Beanie Mania | Movie Review
Since I work from home, I tend to turn on documentaries as background noise. Sometimes they are true crime documentaries but usually I pick something where I’m already familiar with the subject. That way I can easily pick the thread back up if I can’t listen too closely. Unfortunately, I am all too familiar with the Beanie Baby craze.
Beanie Mania is the story of Beanie Babies as told by collectors and former Ty employees. The bean-filled animals went from another plushie in the store to an absolute frenzy where adults would travel to neighboring states just to get a particular doll. Yes, it was as crazy as it sounds.
Like most people in the 1990s, I owned Beanie Babies. I wouldn’t say I was an avid collector but I did have most of the cats before they went out of fashion. Then, toward the end of the craze, I worked at a store that sold them. I never had to deal with adults calling every day looking for certain dolls or people getting too out of hand in the store. So I was definitely interested in seeing what the documentary had to say about how everything went down.
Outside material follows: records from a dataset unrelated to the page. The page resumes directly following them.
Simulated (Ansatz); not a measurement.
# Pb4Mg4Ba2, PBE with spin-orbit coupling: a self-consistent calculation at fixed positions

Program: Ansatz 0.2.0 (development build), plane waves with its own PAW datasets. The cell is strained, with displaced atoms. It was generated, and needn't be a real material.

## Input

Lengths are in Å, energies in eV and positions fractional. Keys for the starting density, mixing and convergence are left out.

Sadly for me, the movie didn’t reveal any new information. Since the documentarians were unable to get an interview with Ty Warner himself, they had to rely on stories from the more widely known collectors. The people who started websites or wrote books about the dolls. If you lived through that time and were lucky enough to have access to the internet (the internet was still pretty young at the time), you probably knew these people or read all of this material already. That means the target audience must be young adults, right?
Well, my 19-year old daughter watched part of Beanie Mania with me. I think she got bored of it because she left about 2/3 of the way through the movie. She didn’t even stay long enough to see the only person she would know (Colleen Ballinger, also known as Miranda Sings on YouTube). To be honest, my daughter liked the McMillions documentary about the big McDonald Monopoly game scandal. Beanie Mania just didn’t have an oomph to it.
If you are thinking about watching it, do it for the nostalgia factor. Especially if you are already familiar with Beanie Babies. However, if you have no idea what I’m talking about, you might find it interesting. Just be prepared to turn it off halfway through if get bored. I really wish the documentarians were able to find more interesting people to talk to. Or at least find some more dirt to talk about. The scandals are what makes people stay til the end.